U.S. Sen. Edward Markey. (Jesse Costa/WBUR)
U.S. Sen. Edward Markey. (Jesse Costa/WBUR)

Sen. Ed Markey came out on Wednesday for City Councilor At-Large Michelle Wu’s mayoral campaign, citing her version of the “Green New Deal,” a localized proposal to deal with the withering effects of climate change.

Markey’s support puts both Massachusetts senators behind Wu’s campaign. Sen. Elizabeth Warren endorsed Wu, a former student of hers and a Senate campaign aide, earlier this year.

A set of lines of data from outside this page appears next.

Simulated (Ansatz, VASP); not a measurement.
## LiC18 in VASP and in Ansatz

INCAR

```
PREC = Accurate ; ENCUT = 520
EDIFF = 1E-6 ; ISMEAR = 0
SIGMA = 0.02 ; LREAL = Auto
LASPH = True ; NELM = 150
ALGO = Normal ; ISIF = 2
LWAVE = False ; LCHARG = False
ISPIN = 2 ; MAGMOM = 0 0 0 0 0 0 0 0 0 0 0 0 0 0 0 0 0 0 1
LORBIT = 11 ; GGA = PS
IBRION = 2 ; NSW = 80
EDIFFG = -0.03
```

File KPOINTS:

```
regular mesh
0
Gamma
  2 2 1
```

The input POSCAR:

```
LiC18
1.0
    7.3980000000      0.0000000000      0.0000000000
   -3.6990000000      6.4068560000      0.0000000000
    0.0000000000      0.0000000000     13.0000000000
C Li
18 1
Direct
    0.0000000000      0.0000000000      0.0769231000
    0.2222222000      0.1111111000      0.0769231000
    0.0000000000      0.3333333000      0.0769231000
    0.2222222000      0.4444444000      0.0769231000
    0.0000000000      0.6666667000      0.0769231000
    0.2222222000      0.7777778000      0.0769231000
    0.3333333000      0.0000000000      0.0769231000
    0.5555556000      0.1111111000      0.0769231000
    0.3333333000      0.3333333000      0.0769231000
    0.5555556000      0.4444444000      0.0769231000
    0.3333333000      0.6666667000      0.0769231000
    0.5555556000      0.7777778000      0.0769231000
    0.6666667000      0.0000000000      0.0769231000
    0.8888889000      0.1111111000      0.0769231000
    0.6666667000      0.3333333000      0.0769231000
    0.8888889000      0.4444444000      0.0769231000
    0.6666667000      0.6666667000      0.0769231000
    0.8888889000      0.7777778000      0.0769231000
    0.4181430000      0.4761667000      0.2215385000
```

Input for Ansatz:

“Her proposals to expand access to free public transportation, decarbonize our economy, and invest in the basic rights of clean air and water will put Boston on a path to implement the systemic changes we need to provide our children, workers, and families a just and livable future,” Markey said in a statement.

Wu’s “Green New Deal” proposal includes an “Urban Climate Corps,” which would involve a paid training program for young people and residents to work in neighborhoods and focus on “green infrastructure installation, climate resilient design, the restoration of natural spaces, and community engagement,” according to her website. Wu has also called for a fare-free public transit system.

Markey, a Malden Democrat, was reelected to another six-year term in 2020 after besting U.S. Rep. Joe Kennedy III in a Democratic primary. Wu’s rival in the mayoral race, City Councilor At-Large Annissa Essaibi George, endorsed Markey, and his campaign manager, John Walsh, told the Boston Globe she was the only one.

Markey and Kennedy both supported a “Green New Deal” at the national level, but Markey, a 74-year-old incumbent who has spent decades in Washington, drew the support of New York Rep. Alexandria Ocasio-Cortez and enthusiastic young supporters. A fellow member of Ocasio-Cortez’s “Squad,” Boston Rep. Ayanna Pressley, endorsed Wu late last week.

“Senator Ed Markey’s bold vision has inspired activists, young people, and so many community members to lead, and I am honored to have his support,” Wu said in a statement. “Throughout his career, he has been a steadfast advocate for working families, environmental justice and a more equitable city, state and nation.”

Throughout the mayoral race, Wu’s campaign has pulled in support from environmental groups. Some of that support has come through super PACs, outside groups that can raise and spend unlimited amounts of money. The groups are prohibited from coordinating with the campaigns they support.

One pro-Wu super PAC, helmed by a former aide to Sen. Warren and known as the “Boston Turnout Project,” has taken in $150,000 from the Green Advocacy Project, a Palo Alto, Calif.-based group with board members who worked on Bernie Sanders’ 2016 presidential campaign. The super PAC has aired two TV ads and poured money into digital advertising on Facebook and Instagram.

A second pro-Wu group, a super PAC tied to the Environmental League of Massachusetts, has taken tens of thousands of dollars from the D.C.-based League of Conservation Voters. The super PAC, which has focused on mailings and digital advertising, has received $100,000 from the Green Advocacy Project.

Essaibi George, who has two super PACs of her own, has said they should get out of the race, while Wu has called for the groups to stay positive.

A spokesperson for the Environmental League’s super PAC told the Reporter on Sept. 22 that the group is “focused on electing leaders who will protect us from the effects of climate change and lead on environmental issues.” The spokesperson added, “In this historic election, our goal is to amplify Michelle Wu’s positive vision and proven approach to addressing the serious challenges before us through a climate lens.”